By Sami Zaptia.
London, 26 July 2016:
The House of Representatives’ (HoR) Libyan National Army Chief of Staff, Abdelrazak Nazhuri, warned that any foreign oil tankers approaching the Libyan coast will be targeted by the air force.
Nazhuri, who has also been appointed military ruler in the east, said that only oil tankers that had been sanctioned by the eastern-based National Oil Corporation (NOC) recognized by the HoR would be allowed to enter Libyan waters.
Nazhuri’s statement seems to have put an end to the reunification of the Tripoli and Benghazi NOC reached in July this year. His threat has come on the back of the meeting by UNSMIL chief Martin Kobler with regional strongman and Petroleum Facilities Guard head Ibrahim Jadhran in the eastern port of Ras Lanuf last week. Kobler was hoping to persuade Jadhran to reopen the eastern oil ports of Ras Lanuf, Sidra and Zuetina.

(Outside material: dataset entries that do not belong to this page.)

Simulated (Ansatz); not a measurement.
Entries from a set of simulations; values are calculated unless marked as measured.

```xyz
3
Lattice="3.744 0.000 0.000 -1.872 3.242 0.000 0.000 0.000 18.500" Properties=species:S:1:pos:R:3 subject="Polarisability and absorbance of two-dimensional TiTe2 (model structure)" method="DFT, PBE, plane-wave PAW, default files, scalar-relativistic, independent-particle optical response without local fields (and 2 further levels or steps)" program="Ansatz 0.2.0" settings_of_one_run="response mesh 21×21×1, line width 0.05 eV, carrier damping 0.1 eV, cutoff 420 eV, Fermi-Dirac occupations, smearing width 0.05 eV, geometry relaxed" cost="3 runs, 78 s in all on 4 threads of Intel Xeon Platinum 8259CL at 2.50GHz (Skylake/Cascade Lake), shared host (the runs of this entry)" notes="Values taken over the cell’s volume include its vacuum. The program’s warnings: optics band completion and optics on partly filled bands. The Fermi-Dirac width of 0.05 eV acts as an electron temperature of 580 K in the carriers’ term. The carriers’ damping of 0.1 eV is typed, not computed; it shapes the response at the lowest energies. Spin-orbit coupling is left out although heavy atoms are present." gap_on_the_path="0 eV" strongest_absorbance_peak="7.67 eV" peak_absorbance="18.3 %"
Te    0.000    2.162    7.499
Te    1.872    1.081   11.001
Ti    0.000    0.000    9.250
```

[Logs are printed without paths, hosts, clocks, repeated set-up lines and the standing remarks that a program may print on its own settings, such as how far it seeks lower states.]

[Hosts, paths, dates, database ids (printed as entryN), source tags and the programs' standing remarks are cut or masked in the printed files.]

Jadhran has been blockading the export of oil from the local coastal oil port terminals under his control since the time of Prime Minister Ali Zeidan back in August 2013. As a result, Libyan oil production has plummeted from a post Qaddafi high of 1.5 million in 2013 to anything ranging from 200,000 to 400,000 bpd in the intervening years.
The Kobler-Jadhran meeting has, however, invoked a negative reaction from the tribes controlling the actual inland oilfields and regions which the pipelines pass through on their way to the coastal ports and oil terminals.
The tribes said that Kobler must speak directly to them and reach a separate agreement with them if he wished to have oil production resumed at the source. They also insisted that they only recognize the HoR and its Abduallah Thinni government in Beida. Jadhran, on the other hand, now claims to recognize the only internationally recognized government of Faiez Serraj and his PC/GNA in Tripoli.
To further complicate matters, Mustafa Sanalla, the chairman of the Tripoli-based and PC/GNA recognized NOC, has slammed Kobler for meeting Jadhran.
In a leaked letter to Kobler, a copy of which was seen by Libya Herald, Sanalla criticized the UNSMIL chief for giving implicit recognition to Jadhran who Sanalla labelled a ‘‘criminal’’. Sanalla objected to Jadhran being rewarded having cost the Libyan state ‘‘over $ 100 billion in lost (oil) revenues’’ in nearly three years.
Jadhran has been extorting the Libyan state at gun point by refusing to open up the oil ports in his region and Sanalla felt the hundreds of millions the PC/GNA was reportedly going to pay Jadhran could be better spent on other oilfields and facilities to increase production – not under Jadhran’s control. Sanalla also threatened to withdraw his recognition of the PC/GNA.
Jadhran hit back at Sanalla’s criticism and promised to reopen the oil ports under his control within days if the PC/GNA signed an agreement with him. It is believed he is awaiting a pay-off
If carried out, Nazhuri’s threat to fire on oil tankers approaching Libyan ports without the HoR’s permission would seem be a further blow to the international community and the PC/GNA’s plans to increase Libya’s oil production. It could also be a blow to the whole existence of the hitherto ineffective UN-backed PC/GNA.
Libya is teetering on the brink with power cuts, a cash crisis, high crime and insecurity, a budget deficit and fast depleting foreign currency reserves. A boost in state revenues through increased oil production could facilitate some relief. But it seems increased oil production is intricately linked to the existing complex political conflict and the one cannot be solved without solving the other.
At the heart of the differences are the refusal of the HoR to recognize the Serraj GNA. The HoR dislikes the non-consensual nature of the PC and that is why the PC’s eastern representative Ali Gatrani has boycotted the PC.
The HoR objects to the PC/GNA relying on Tripoli-based militias to prop it up. It had expected its Khalifa Hafter-led Libyan National Army to be incorporated into a tribal/city/regional-free army. The HoR refuse to allow Hafter to be replaced as head of the army by the PC and feel the PC/GNA is dominated by ‘’Islamists’’.
The Tripoli-based powers refuse to recognize Hafter who they consider to represent the former Qaddafi regime and accuse him of committing crimes against civilians in his so-called war against extremists in Benghazi and Derna.